The FBI released the preliminary 2010 UCR Crime numbers yesterday. The Preliminary UCR Report just covers the crime number for those cities with a population 100,000 or greater. After I got the press release in my email yesterday morning, I popped on over to the FBI’s Preliminary UCR Report website to take a peek at the numbers.
One thing I noticed about the numbers was something I notice every year, the population numbers they always cite never jive with the US Census population estimates. Up till now I’ve always attributed it to the FBI and Census using a different methodology for projecting the population estimate between the decennial censuses. However, I figured that since the 2010 Census numbers were available that the FBI’s estimate would be recalculated to be more in line with Census. However, when I looked at the numbers for the sleepy little burg where I work, the FBI understated the numbers by about 5,000.

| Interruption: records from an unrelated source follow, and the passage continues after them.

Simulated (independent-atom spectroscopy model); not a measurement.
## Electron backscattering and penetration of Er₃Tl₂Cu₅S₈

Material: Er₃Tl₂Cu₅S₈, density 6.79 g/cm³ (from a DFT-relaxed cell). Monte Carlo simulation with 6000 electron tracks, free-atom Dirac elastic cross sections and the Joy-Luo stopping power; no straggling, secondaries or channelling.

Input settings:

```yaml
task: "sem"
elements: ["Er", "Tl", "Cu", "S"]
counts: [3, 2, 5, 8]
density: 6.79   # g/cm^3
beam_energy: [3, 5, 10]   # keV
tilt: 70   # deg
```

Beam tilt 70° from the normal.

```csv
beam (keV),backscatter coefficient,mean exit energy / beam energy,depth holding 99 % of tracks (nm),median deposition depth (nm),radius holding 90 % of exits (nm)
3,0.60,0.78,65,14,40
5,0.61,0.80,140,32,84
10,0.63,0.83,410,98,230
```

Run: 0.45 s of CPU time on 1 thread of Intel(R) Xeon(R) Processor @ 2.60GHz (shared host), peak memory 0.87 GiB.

I put together a spreadsheet of the population figures used both by the preliminary 2010 UCR and the 2010 Census numbers. I was surprised that the numbers ranged from a -8.1% under estimate to an 11.74% over estimate just for the Texas cities listed.
Of course the problem with this is that if you take the simple approach to figure crime rates by calculating rate based on the FBI’s population number, these differences can make a big difference in how your rates calculate. One other thing I noticed was that the FBI had 34 Texas cities as having a population of 100,000 or greater. However, comparing this to the 2010 Census numbers, there are only 29 Texas cities with a population like this.
I have never been able to find any note of the source of the population figures that UCR uses. They certainly don’t use the population that we list on the UCR forms we submit because at my agency we always use the US Census estimates. I sure wish that the FBI would get on the same sheet of music as the Census Bureau. After all, they are supposed to be the keeper of the “official” population figures.